Great first posts!
If a delivery center is handling over 100 cars a day, it is totally understandable that a few new owners would not have a good experience.
Generally, almost all online businesses have a roughly 5% problem rate - it more or less doesn't matter what you're selling or how.
Go to almost any product selling on Amazon and look at the 1-star reviews. Nearly every product has at least a couple of them. Doesn't mean that the product is bad - it just means that it's typical of anyone doing business at a distance.
My wife and I ran an online business (selling little model buildings to people who play table-top games!) - and we were INSANELY careful about having good customers. We had 95% 5-stars and 5% 1-star reviews - just like everyone else. Problems occur at every step - and many of them aren't yours.
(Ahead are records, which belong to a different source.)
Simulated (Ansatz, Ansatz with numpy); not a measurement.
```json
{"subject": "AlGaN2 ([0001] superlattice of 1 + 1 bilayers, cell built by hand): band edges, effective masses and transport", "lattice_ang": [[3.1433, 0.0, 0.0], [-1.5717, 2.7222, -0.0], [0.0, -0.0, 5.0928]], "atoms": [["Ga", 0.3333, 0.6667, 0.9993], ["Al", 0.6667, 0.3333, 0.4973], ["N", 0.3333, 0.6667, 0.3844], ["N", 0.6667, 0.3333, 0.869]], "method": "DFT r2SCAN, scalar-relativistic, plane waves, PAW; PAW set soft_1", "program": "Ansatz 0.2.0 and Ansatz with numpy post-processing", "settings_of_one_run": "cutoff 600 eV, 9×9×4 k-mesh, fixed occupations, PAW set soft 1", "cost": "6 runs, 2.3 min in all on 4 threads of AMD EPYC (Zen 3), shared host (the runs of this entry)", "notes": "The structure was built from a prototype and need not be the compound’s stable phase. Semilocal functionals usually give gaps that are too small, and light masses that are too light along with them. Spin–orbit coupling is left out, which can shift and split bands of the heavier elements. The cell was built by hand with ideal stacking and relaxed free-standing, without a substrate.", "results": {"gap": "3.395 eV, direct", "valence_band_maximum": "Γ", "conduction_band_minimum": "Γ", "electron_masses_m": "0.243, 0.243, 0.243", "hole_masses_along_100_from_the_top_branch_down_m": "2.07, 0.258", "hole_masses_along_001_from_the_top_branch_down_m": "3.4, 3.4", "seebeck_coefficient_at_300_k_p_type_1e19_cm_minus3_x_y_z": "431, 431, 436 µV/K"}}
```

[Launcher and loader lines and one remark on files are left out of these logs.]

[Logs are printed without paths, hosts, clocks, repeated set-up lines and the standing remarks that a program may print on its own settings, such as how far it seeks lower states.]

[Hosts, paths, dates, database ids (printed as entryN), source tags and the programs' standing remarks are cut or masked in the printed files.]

We had a package we sent from Texas to Malaysia - we did everything right - but the customer ignored the requests to go to their post office an pay customs/import duty...so the entire package got returned to us about 6 months later. The cardboard box was COVERED with stickers from a dozen different customs, shippers and post offices - it had 3" rips in the cardboard and was so battered, that it looked more like a football than a shipping box! The product inside was smashed to hell - so we had to re-manufacture and re-ship the entire bundle - we put a couple of 'freebie' extra models in for him with a note explaining and apologizing for the delay. It finally got to the end customer in perfect condition - but 6 months late...and the bastard gave us a 1-star review for slow shipping!
Now - that said - we did make genuine mistakes - but still, 5% is a good number for how many transactions will go sufficiently wrong to get you a 1-star.
We never once got a 2, 3 or 4 star review. It was either "You guys are GODS and CAN DO NO WRONG!!!" or "Your product is total and utter *sugar* and your customer service is horrible!"...never anything in between.
So - I figure that if a delivery center handles 100 cars a day - there are going to be somewhere around 5 "oopsies" per day. Those people will blast social media with grief...presuming that their experience is typical.